Favorite Beers: Orval, Samuel Smith, Duvel, Hennepin, Oude Gueze, Chimay, Dogfish Head, Anchor Steam, and anything made by Trappist monks.

Sunday, January 23, 2005

My Saison Adventure

So yesterday I made my first Belgian beer. It was a Saison in the general manner of Saison Dupont. I started with a recipe from Radical Brewing and then tweaked 2 or 3 things to get a slightly higher gravity, to use up a little extra malt, to up the hop aroma a teensy bit, and whatever I felt like (I'm getting more confident about improvisations). So here's what I did:

Tried to preboil some portions of the water--I still haven't noticed any chlorine type things in my beer so I think I have awfully nice city water, but it can't hurt to drive off any chlorine where possible. I'm looking into a little filtration set-up too.

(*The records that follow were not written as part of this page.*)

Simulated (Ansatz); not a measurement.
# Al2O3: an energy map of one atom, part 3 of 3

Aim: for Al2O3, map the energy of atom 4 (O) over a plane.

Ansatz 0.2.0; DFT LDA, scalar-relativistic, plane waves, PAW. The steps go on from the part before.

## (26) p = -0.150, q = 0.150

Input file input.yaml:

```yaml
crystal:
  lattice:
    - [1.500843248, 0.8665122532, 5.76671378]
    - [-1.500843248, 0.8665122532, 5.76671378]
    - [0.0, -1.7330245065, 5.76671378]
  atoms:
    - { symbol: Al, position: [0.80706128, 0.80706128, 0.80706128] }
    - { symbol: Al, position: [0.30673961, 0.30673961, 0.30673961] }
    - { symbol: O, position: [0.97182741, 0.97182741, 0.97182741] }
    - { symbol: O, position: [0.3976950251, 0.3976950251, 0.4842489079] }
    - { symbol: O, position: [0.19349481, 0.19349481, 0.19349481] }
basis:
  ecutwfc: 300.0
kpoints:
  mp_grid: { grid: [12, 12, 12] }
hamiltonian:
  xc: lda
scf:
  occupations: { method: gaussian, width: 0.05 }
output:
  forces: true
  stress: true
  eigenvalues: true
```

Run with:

Anyway I mashed the following in an upward infusion. I was too lazy to look up the appropriate strike temperature so I simply combined nice warm water with these malts and raised from around 120 up to the low 150's over a period of perhaps twenty minutes:

6 lbs Dingemans Belgian Pilsen Malt (Lovibond 3)
2 lbs Weissheimer Munich Malt (Lovibond 9)
1/2 lb domestic Munich
1/4 lb Special Roast (Lovibond 50, Briess)
1 lb wheat malt

The Special Roast was a random last minute thought--I knew I needed just a touch more malt to get the gravity up and I thought it might give just a teensy extra orange tweak to the color--we'll see. I need to find a better way to regulate mash temp as mine tend to be all over the map in the pot, but I eventually got it to settle out around my target of 152, but it spent time at various temperatures--this was a little sloppy. Oh, I also added a tsp of gypsum, which is becoming my default water addition for hoppier, pale-ale-ish beers. Need to do more water chemistry research. I gave it a good hour-long saccharification rest and then tried to mash out properly but got a somewhat anemic temperature of 160-5. Figured that was good enough, transferred gently to my Zapap lauter tun and sparged with 170 degree water. Collected around seven gallons and did my usual over-vigorous boil in three kettles. I let it go about 25 minutes then added 1 oz. Northern Brewers for the remaining sixty minutes along with 1 lb 3 oz of pale Belgian candi-sugar. I'm interested to keep an eye on different sugar choices in my Belgians over the next few months--candi-sugar is a rip-off but I thought I'd try the classic.

Due to the vigorous boil (and perhaps more sparge water getting caught in the wheat?) I realized the gravity was a little high and added I think three quarts of water near the end, looking to get it into the mid-1060's as opposed to 1070-1071 which I was flirting with. Will make a higher gravity Saison later. All this time I was hanging out with Brad, who's learning to brew, and Wayne. At some point I must've gotten distracted because I leaned into the stove too far and caught my loose shirt tails on fire. I think I yelled something like "Motherfucker" and began flapping at the flames, which were not insubstantial. You get very focused when there are eight inch flames in the area of your right hip. Although maybe not so focused, because the guys said later that I also seemed peculiarly intent on continuing to stir the beer. Anyway I eventually figured out that the sink was my pal and doused the damned shirt. In tribute to this I believe I'll call this beer La Chemise Enflamme. Imagine an accent over that "e." I guess it's sort of a nod toward La Biere de Sans Culottes, a not-too-distant style.

Almost forgot the Irish Moss but finally threw some in with 15 or 20 left. 1.5 oz whole Czech Saaz with 20 minutes remaining. 2 oz whole East Kent Goldings with 5 minutes left, plus (at five minutes again) my spice addition: Zest of one orange, zest of 1/4 of a smallish grapefruit, .6 oz nice Indian coriander, and about a 1/4 tsp. grains of paradise (courtesy of Katrina). All that stuff wound up in a knotted More Beer steeping grain bag which was a big improvement over other things I've tried--hope it doesn't cut down on the absorption too much. The resulting beer (About 5.5 gallons? Maybe a little more?) went into a carboy at 1064 and was around 78 to 80 degrees. I pitched a rather anemic looking Wyeast 1388 starter. My highly inaccurate Pro-Mash twiddlings suggest an efficiency between 75 and 80 percent. And, wonder of wonders, the yeast is fine. I pitched at 6 or so and it was fermenting vigorously when we came back from a wild party at about 2:30. So Belgian brewing rocks. Did I mention it was snowing like holy hell the entire day too?